Message In A Bottle Review

Message In A Bottle
A woman discovers a tragic love letter in a bottle on a beach, and is determined to track down its author.

by Ian Nathan |
Published on
Release Date:

23 Apr 1999

Running Time:

119 minutes



Original Title:

Message In A Bottle

Given the scope of his recent disasters you can forgive Kevin Costner for opting for safe territory in this adult romance about emotionally tortured souls rediscovering love with great difficulty. The disconcerting truth is that despite all of its assured acting, pristine skylines and worthy attempts to have big talks about relationships, it still amounts to horridly transparent weepy claptrap.

The set-up is rapidly assembled and cutely romantic. Troubled boat-builder Garret Blake (Costner) writes emotionally stricken letters to his dead wife and sets them adrift in the ocean. By chance, troubled divorcee Theresa Osbourne (Wright Penn) discovers one and is so swept away by its lyrical pangs, she utilises all her journo talents to locate the forlorn sailor. And so she does. And so they fall for one another. With all those twilight beach rambles, yachting ventures and "perfect steak dinners" it was pretty much inevitable. As are the necessary emotional pressure points (he's got this dead wife thing going, she's not told him about reading his mail) hamfistedly introduced into a lush middle-class love story.

It's all thinly likeable, Wright Penn is affecting in her attempts to break through to a frozen heart and the clutch of supporting characters, especially Newman doing a juicy wise old buffer shtick as Garret's dad, add enough colour to upset the rambling cliches. There are even odd flashes of genuine emotive power - the big father-son showdown is a genuine heart grabber. But Mandoki is unwilling to pursue friction, favouring sequinned sentiment played out to la-di-da soft rock - the hideously tasteful sex scene oozes out like some Ikea ad for pine framed double-beds. And there is nothing worse these days than an acceptably dumb Hollywood romance Sellotaping on a surprise extra dimension in the vague hope of adding intelligence and maturity.
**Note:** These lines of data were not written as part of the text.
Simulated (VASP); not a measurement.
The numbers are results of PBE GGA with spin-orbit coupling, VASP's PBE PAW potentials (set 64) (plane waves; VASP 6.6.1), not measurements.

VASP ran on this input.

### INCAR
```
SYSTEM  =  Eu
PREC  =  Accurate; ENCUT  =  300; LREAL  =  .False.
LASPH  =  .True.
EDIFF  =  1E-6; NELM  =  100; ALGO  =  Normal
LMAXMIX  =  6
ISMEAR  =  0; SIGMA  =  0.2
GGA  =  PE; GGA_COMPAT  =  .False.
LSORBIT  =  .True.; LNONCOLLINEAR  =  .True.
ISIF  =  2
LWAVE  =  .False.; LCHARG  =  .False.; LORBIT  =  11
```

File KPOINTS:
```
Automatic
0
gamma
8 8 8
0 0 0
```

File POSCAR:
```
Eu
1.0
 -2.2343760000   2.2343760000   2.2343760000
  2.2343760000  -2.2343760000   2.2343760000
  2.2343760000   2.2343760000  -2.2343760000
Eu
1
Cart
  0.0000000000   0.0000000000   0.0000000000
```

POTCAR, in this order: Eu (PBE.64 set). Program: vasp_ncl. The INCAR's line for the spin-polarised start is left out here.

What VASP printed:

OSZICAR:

So misjudged is the final "profound" development that in its sheer rumness you idealise a delightful situation where screenwriter DiPego somehow got his wires crossed with another Eastern seaboard drama. And as Costner casts off in his new spangly yacht - the embodiment of his dead wife we are bafflingly led to consider - a freak 30-foot Great White swims into his waters and he shockingly realises he's gonna need a bigger boat.